Through painting, printing, photography, 3D animation and film, multimedia artist Peter Alwast experiments with new methods of creating images. His multi-step production process, in which he repeatedly splices and combines the same motifs, allows him to produce cinematic and abstract works that hint at futuristic worlds.
Alwast’s compositions of imagined landscapes are depopulated, dreamlike and often feel timeless, as if hovering in a space between the real and the virtual. This is true across all mediums he utilises, from his washed-out, pastel-coloured oil paintings that feature faint architectural forms floating—or falling—through a wintery sky (as seen in his 2007 exhibition Places That Don’t Exist at George Petelin Gallery), to his video work Everything (2008), a five-minute, three-channel animation featuring an imaginary landscape of snow-capped mountains, half-built houses, industrial neon tubing and a bright yellow car.
The visual complexity running throughout Alwast’s work is only amplified by his laborious methodology. Typically beginning by drawing or painting an image, Alwast then photographs it and composes it again as a virtual space using computer software. He then prints the resulting image out and physically draws onto it once more. The process results in complex and dense imagery, as seen in works such as Haystacks (2011), which features a collection of three open-ended cubes, each constructed from sheets of paper sitting in an imagined grey room—some printed with images of the ocean, others covered in colourful childlike drawings—and Storm (2011), a surreal, candy-coloured scenario, where a single piece of paper with cloud forms scribbled on it intersects a cross-section of metallic, ocean-like water. Alwast also works with a reversed version of this process—drawing digitally first, then collaging the physical, printed images together afterwards, as seen in his colourfully abstract works Junction (2011) and Always Forever (2011), both of which are made up of multiple giclee prints.

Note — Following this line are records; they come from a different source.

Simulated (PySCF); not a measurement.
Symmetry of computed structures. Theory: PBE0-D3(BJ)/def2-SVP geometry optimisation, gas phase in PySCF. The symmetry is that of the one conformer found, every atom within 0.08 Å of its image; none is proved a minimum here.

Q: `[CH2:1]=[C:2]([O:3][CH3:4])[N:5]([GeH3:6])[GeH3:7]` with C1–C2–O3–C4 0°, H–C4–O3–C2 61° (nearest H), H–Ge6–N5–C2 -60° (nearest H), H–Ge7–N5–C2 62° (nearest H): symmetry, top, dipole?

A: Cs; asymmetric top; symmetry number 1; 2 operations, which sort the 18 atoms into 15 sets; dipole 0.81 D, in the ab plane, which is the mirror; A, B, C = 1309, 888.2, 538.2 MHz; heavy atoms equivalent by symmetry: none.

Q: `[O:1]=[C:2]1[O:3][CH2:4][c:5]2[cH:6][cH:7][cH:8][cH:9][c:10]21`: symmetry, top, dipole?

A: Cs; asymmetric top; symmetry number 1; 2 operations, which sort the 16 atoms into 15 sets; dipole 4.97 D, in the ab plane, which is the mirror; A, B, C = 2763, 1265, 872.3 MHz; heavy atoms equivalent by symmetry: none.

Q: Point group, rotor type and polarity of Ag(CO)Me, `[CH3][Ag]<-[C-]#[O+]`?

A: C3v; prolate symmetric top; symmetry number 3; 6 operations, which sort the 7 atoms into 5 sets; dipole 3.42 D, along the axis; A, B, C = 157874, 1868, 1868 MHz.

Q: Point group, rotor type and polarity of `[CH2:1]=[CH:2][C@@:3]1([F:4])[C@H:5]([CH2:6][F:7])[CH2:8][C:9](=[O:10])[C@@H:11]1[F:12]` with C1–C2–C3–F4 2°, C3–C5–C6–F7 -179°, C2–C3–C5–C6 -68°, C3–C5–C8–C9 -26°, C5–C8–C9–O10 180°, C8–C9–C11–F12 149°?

Alwast’s concern with light and form are reflected in his video works, such as Future Perfect (2011), in which a light source is suspended near a landscape’s horizon. This effect holds the viewer in a perpetual twilight zone—never arriving, never leaving. He achieved a similar tension in his 2013 exhibition Duets (2013) at Gallery 9 in Sydney by juxtaposing an image of curved pieces of paper directly beside an image of a similar composition, both images combining painting and photography and neither one more real than the other.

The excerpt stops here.